12.07.2016

Suicide is NOT the Answer!

"I want to die."

I said this to my husband or thought this every day for 5 months (from November 2015 to March 2016).  Even if it was the best day I had had in a long time, I still couldn't shake the thought that death felt like a better option for me.  I didn't want to go on, and I honestly thought it was only a matter of time before I would be gone.  Sometimes I prayed that God would take me so that it wouldn't be wrong, and sometimes I asked for my husband to pray for that, too.  I can only imagine the pain and fear that must have surrounded him during my darkest moments.

At first, it was just a thought, but after a few weeks, it got more serious, and I thought about the specific details of how I would do it.  One cold, November evening in 2015, I was in a deep, dark, bad place.  I thought that there was no way I could make it through the week.  In fact, I didn't even think I could make it through the next day, so I started formulating a plan.  As I was intently focused on these terrible thoughts, my husband recognized my silence and broke through my thoughts by asking, "What are you thinking about?"

More silence followed as I thought: How am I supposed to explain to him that I have reached this point of complete helplessness, hopelessness, and darkness?  How am I supposed to tell him what I am actually thinking?

After a few minutes, I very quietly mumbled, "I want to die, and I was sitting here planning it out."  Of course, he was worried.  Of course, he took immediate action to help me.  Of course, he wanted to do everything in his power to keep me here, to bring light back into my life, and to give me hope.

His five words of asking what I was thinking about changed my life.  I really think God must have intervened, because I don't think there is any other way that my husband would have known exactly what to ask at exactly the right moment, or that I could have shared the dark thoughts in my mind at that moment.

Over the next few months, through the valiant efforts of my husband and the help of a counselor, I was eventually able to overcome these daily thoughts and rise out of the darkness that surrounded me. God even allowed me to completely escape the heavy and strong grip of depression for 3 months this last summer.  It felt so good, so refreshing, so rejuvenating.  Some days during the summer, my mind would turn back to the 5 months of darkness, the 5 long months when I was sure that all hope was lost and that I would never see light again.  I was filled with gratitude that my husband asked a critical question at a critical time, so that I didn't act on the dark feelings that surrounded me, and so that I could get to that point of feeling happiness and hope again, something I was convinced only a few months earlier that I would never reach.

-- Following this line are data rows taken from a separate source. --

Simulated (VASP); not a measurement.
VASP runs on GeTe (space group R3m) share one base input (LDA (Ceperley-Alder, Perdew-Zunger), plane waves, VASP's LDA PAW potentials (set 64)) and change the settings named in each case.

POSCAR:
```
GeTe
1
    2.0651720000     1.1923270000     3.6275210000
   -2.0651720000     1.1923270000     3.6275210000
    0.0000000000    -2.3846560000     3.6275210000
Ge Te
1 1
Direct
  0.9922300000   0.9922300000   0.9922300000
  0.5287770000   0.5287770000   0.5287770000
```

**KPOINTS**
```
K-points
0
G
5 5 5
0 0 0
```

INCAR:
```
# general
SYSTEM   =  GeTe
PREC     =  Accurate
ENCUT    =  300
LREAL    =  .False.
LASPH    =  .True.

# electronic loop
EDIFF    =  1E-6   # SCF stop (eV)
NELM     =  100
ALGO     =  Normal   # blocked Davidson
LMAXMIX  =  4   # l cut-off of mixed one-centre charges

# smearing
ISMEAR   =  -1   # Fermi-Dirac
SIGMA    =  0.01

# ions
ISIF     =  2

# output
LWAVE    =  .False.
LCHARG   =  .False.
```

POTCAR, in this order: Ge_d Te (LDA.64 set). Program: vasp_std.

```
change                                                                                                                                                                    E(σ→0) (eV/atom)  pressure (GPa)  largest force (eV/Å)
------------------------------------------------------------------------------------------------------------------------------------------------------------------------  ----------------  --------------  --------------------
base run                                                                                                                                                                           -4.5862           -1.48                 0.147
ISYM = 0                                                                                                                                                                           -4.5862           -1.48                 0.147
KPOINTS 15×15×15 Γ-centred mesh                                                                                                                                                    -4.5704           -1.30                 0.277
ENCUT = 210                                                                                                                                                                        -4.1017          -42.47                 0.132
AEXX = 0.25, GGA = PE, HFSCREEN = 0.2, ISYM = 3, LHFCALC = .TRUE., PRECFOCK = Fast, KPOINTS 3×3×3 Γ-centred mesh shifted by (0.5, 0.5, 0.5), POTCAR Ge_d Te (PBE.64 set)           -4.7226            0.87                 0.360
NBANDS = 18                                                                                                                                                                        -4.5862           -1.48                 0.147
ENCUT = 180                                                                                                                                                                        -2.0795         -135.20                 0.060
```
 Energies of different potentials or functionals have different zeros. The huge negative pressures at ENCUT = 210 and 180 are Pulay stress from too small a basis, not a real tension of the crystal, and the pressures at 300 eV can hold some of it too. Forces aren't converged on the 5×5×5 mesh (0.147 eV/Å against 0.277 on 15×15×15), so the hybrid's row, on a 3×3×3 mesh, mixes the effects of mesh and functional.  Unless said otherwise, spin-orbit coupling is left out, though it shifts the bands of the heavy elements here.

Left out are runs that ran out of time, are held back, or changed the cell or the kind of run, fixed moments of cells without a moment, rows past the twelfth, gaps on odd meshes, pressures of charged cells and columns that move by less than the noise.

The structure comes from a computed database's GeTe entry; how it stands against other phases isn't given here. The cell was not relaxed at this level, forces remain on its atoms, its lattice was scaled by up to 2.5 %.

While experiencing this time of light, I was able to realize that light ALWAYS comes again, even if we feel surrounded by darkness.  Going through depression isn't going deeper and deeper into a cave.  It's going through a tunnel, where someday we will reach the end and there will be light again, even though everything is dark in the present.  The light always comes again, so we have to trust in future light, when there is nothing but darkness.

Now I am in darkness again.  Don't worry!  I'm not completely helpless or hopeless right now, but I am in darkness.  I am trusting in God that the light will come again and that there is always hope.  If you are in darkness, PLEASE do not give up on yourself or on your life.  Trust me when I say that the light always comes again.  It will come, and when it does, it will far outweigh the pain and darkness that led to it.  Open up to someone, anyone.  Get help.  We can trust in the future light together and help each other until we get there again.

1 comment:

  1. Thank you for sharing your experience. I know that darkness. And, you are right! The light always comes again. What a great reminder, too, that we should follow through on our promptings like your husband did. No matter how awkward they may seem in the moment, it may mean a world of difference to someone else.